Huffpost Denver
THE BLOG

Featuring fresh takes and real-time analysis from HuffPost's signature lineup of contributors

Weston Gentry Headshot

The Now Infamous Denver Nativity Scene: Is It Pushing Christianity or American Culture?

Posted: Updated:

Anti-religious zealots begin to salivate about this same time every year. Armed with little more than a handful of memorized separation of church and state quotes from the Founding Fathers, they scan the country in search of "misplaced" religious icons. Their latest target is the Nativity scene that sits on the steps of the City and County Building in Denver.

Helping spearhead the cause is an angry little elf named Marvin Straus who is the co-founder of the Boulder Atheists and represents the Colorado Coalition of Reason (COCORE). Responding to the Nativity scene displayed in front of a public building, he told 9NEWS on Tuesday, "the message is there should be no government supported religion, and that's what we have here."

Straus and COCORE are attempting to ward off what they perceive as the encroachment of religion, specifically Christianity in this case, on the Christmas holiday. Forgive me for being the bearer of bad news to COCORE, but that ship sailed a long time ago.

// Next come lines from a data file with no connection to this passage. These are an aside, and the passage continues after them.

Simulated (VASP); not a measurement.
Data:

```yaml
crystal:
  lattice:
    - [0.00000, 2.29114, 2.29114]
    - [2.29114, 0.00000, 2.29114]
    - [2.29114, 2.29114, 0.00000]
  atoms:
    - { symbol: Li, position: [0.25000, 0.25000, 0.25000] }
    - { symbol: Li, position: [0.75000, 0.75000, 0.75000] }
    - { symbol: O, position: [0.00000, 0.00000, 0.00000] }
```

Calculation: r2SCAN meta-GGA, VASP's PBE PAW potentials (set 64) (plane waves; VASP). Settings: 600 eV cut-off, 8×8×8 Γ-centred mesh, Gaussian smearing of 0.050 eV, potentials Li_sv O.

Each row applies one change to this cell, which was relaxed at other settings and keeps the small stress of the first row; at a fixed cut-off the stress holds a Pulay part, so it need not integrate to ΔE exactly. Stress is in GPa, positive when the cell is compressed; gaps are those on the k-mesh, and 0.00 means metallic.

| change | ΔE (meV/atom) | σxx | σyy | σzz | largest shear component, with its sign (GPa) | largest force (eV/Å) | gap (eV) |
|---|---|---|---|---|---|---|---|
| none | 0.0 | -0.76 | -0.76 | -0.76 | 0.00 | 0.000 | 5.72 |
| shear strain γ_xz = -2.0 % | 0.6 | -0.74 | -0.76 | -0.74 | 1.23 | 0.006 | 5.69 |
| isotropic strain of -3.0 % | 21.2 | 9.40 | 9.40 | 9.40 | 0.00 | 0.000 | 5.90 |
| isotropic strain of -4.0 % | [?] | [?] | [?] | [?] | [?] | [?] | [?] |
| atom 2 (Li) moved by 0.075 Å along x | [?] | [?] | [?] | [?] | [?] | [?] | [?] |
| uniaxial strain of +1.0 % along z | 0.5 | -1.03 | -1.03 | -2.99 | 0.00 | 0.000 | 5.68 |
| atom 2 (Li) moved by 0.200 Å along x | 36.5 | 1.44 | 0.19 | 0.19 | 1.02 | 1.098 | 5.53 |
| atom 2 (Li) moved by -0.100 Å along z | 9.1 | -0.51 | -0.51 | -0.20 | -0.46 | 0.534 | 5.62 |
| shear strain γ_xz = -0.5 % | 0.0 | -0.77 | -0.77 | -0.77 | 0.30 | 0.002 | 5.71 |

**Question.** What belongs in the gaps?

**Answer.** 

While it is well within their rights as citizens to protest, I often wonder if they are genuinely concerned about the separation of church and state or just discontent with the way religion has shaped American culture as a whole. All they really seem to be accomplishing with their protests is tarnishing a time of celebration for most everyone else--religious and irreligious.

It reminds me of a familiar Christmas story involving a certain green villain.

Straus earns the label of Grinch this year because he and COCORE will be renting three billboards in the Denver area for the next month at a cost of approximately $1,000 to protest the Nativity display in front of Denver's City and County Building.

The message of the billboards will read, "Stop government support of religion. Move this Nativity scene to a church."

Allow me to invoke my nearly half-decade of experience as a beverage engineer (barista) as a means to illustrate a point.

For a Starbucks barista, Christmas time is like a bris--quick but painful. After my shifts I would retreat home exhausted, reeking of curdled eggnog, my retinas burning from overexposure to the holiday cups, and worst of all with the same ten Christmas songs on repeat in my brain for nearly a month.

Christmas music in moderation is good. Christmas music on loop in public places is pure evil. The crown jewel of annoying Christmas songs is "Santa Baby." Starbucks loves that one. If you want a sure-fire way to get spit in your latte just serenade a barista with that holiday "classic."

Along with "secular" songs like "Santa Baby," Starbucks also plays many traditional Christian Christmas hymns. As a student of Christian theology, when a Christian hymn would start I would always freeze, watch my customers, and brace for impact. But to my surprise nothing ever happened.

We never received a complaint about the Christian hymns even though I expected it every time those songs played. After all, those hymns are chock-full of Christian theology. Take the first stanza of a popular Christmas hymn that Starbucks likes to play called "God Rest Ye Merry Gentlemen."

God rest ye merry, gentlemen, let nothing you dismay, 
 Remember Christ our Savior was born on Christmas Day; To save us all from Satan's power when we were gone astray.


Christ Our Savior? Save us all from Satan's power? Gone astray? WHAT?! Is Starbucks making me pay four bucks for coffee and preaching at me to boot?

Before you rush out to picket your local Starbucks, hear me out. Howard Schultz isn't a Christian. He's Jewish. So why would he allow Christian doctrines to echo in his hallowed temples of caffeine?

It's because Schultz and the Starbucks brass understand what Straus and COCORE don't want to accept. Christmas hymns, Nativity scenes, and the like have and will always be part of the American Christmas experience, not just the Christian one.

In fact, Nativity scenes have become such a part of American culture that some of the Nativity characters have begun to assume Western characteristics.

Take the Nativity scene in question in front of Denver's City and County Building. I can't tell you what Jesus looked like exactly, but I assure you he and his mother weren't pasty-white and blue-eyed. Furthermore, I seriously doubt Jesus wore a bleached white onesie and was smiling ear-to-ear at birth.

If the scene were really accurate, the baby would have a lot darker skin, he would be covered in amniotic goo, and he would probably be screaming at the top of his lungs.

The point is Nativity scenes don't solely portray the Gospel story, but they also incorporate elements of the culture of which they are a part. For some the Denver Nativity has a profoundly Christian meaning, but for others I suspect it's akin to Christmas hymns at Starbucks. It's just background music in the midst of many distracting treats.

Neither point-of-view seems bothersome, but it does seem very Grinch-like to ruin the holiday season for everyone else.

The City and County Building Nativity Scene in Denver has survived 40 years of legal challenges, and I'm sure it can withstand one more. COCORE might have an easier time trying get rid of Santa Claus.

Hopefully, Straus and COCORE's hearts will grow a little bit this year. Maybe they could even put the $1,000 earmarked for inflammatory billboards toward something that might be remotely effective like feeding the poor or clothing the homeless.